Imposing an LTD Requirement Could Have Unintended Adverse Consequences
Various bad things are briefly mentioned as potential consequences of the agencies moving forward with a rule like the one floated in the ANPR. In addition to the expected arguments that this would adversely affect the cost and availability of credit, the trades also try to turn back on the agencies a few of the justifications underlying the ANPR. For example, BPI says that if competition is a concern, then imposing additional requirements on large banks could be counterproductive, in that it would dissuade them from growing and competing with their larger peers. Financial stability could also be harmed, BPI argues, through the imposition of LTD requirements that are procyclical and drive activity to non-bank providers.
The Agencies Would be Vulnerable to Lawsuits
After laying out their arguments why new resolution-related requirements would be a bad idea, ABA and BPI make a series of claims about why, if the agencies nonetheless move forward, a rule could be subject to various legal challenges. Even if you personally do not take these very seriously, others might, so I think at least some of them are worth paying attention to. I’ll briefly mention three here.
“Shall” Tailor. Section 165 of the Dodd-Frank Act was amended in 2018 to provide that the Federal Reserve Board “shall” tailor the application of enhanced prudential standards by differentiating based on riskiness, complexity, and any other factors deemed appropriate. (This used to say “may”.) ABA’s letter thus references the agencies “statutory obligation to tailor regulations to the relevant risks.” It is not clear to me how a court would treat this change in wording, although it could wind up being sort of ironic in hindsight that a certain Michael Barr in 2018 warned that this language would give banks a “litigation tool” against stronger standards.
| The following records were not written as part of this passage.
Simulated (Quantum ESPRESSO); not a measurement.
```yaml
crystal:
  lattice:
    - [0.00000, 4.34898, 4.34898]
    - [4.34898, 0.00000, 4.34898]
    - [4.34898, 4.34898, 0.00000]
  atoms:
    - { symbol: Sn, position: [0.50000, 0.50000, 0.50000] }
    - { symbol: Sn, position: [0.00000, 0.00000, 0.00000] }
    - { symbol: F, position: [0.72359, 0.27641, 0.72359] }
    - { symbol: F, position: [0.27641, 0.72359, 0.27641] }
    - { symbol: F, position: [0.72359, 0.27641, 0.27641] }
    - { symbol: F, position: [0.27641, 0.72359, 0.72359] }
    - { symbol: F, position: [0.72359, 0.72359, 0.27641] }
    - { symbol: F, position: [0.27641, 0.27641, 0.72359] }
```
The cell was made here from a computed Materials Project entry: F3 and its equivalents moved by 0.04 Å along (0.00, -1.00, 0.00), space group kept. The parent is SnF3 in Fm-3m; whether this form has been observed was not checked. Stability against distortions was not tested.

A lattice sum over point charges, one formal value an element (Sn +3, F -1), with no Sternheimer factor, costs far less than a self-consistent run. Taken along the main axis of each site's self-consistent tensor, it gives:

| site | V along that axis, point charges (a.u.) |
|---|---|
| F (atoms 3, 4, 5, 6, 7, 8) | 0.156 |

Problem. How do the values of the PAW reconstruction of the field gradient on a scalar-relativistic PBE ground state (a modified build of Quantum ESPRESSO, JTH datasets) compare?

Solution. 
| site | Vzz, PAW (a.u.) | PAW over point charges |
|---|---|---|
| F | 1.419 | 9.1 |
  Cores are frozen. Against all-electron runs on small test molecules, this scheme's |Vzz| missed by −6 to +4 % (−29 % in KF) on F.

Major Questions Doctrine. ABA’s letter also references the Supreme Court’s decision last year in West Virginia v. EPA, which the letter characterizes as standing for the proposition that under the major questions doctrine a clear statement from Congress is required before an agency can regulate a fundamental sector of the economy. Applying an LTD requirement to large banks, the ABA says, “is exactly the sort of regulatory action the doctrine is intended to govern.” Given the ongoing questions about how the courts will apply the major questions doctrine, I am not sure I could confidently say that anything is, or is not, “exactly” what the major questions doctrine is supposed to cover. But still I think the ABA is right that this question hangs over a number of forthcoming rulemakings.
I do wonder about how far the ABA is willing to take this line of argument, however. Aren’t GSIBs in some respects an even more fundamental element of the financial sector? Not all of the requirements imposed by the agencies on GSIBs are specifically contemplated by Section 165 (or other laws). Does the ABA think those requirements are on shaky ground, too?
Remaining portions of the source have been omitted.